India plans to directly invite Sri Lankan ethnic parties, including the pro-LTTE TNA, for parleys to resolve the Tamil issue in the country, a media report has claimed, prompting the main opposition party to seek a clarification from the Mahinda Rajapaksa government.

News website Asian Tribune.Com has claimed that India will be directly inviting Sri Lankan Tamil political parties to New Delhi for one-on-one talks.

"There is a talk that India will invite minority and minor parties for discussions on the Tamil issue. We are hopeful of such meetings but so far no parties have got any invitation in this regard," a leader of a Muslim party told PTI on condition of anonymity.

"It is also reported that top officials in New Delhi are now preparing to draft reform proposals based on the findings from these discussions. They will thereafter present them to Colombo," the Asian Tribune said.

Reports from Delhi said that the main reason for the direct invitations is the continuous delay on the side of Colombo to produce solutions for Tamil grievances despite the end of war for more than a year, it is learnt, it said.

"The invites for discussions will be directly extended to all ethnic minority parties in Colombo. They will made after the official visit of Lanka President Mahinda Rajapakse to New Delhi concludes," the website said.

All Lanka minority ethnic parties will be invited, reports said. The first political party to be invited is the Tamil National Alliance, followed by other ethnic-minority parties," it said.

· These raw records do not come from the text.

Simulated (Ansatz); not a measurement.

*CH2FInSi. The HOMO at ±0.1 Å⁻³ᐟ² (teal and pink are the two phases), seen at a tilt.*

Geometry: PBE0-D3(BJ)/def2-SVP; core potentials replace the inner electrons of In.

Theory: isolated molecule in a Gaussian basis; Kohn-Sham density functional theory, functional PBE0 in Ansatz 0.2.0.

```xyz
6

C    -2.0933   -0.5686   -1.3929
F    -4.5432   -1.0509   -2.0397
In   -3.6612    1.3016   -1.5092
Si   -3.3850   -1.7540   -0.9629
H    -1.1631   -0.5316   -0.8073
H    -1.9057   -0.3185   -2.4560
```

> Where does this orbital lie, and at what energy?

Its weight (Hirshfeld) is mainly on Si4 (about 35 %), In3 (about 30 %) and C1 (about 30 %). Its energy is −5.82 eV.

Meanwhile, Sri Lanka's main opposition United National Party has sought clarification on whether India was inviting the country's minority parties for direct talks to resolve the Tamil issue, even while demanding major political parties also be included in this exercise.

Raising the issue in Parliament, senior UNP leader Ravi Karunanayake demanded that major Sri Lankan political parties should also be included in the overall deliberations as they too represented the minorities.

Karunanayake said, he as a Parliamentarian from the Colombo district, also represented the interests of Tamils and Muslims (who also speak Tamil) besides other minorities.

"Any move to exclude the major political parties and to discuss the issue with only minority parties is fraught with danger and could give rise to the earlier situation years ago when arms were also given to the minority parties while holding parleys," Karunanayake told the House.

"That situation can recur", Karunanayake said, while asking the government to ensure that in the event of India undertaking such an exercise should also hold discussions on the issue with major political parties of Sri Lanka.

"Even political parties representing the Plantation Tamils in the country will be included, it is reported," the website said.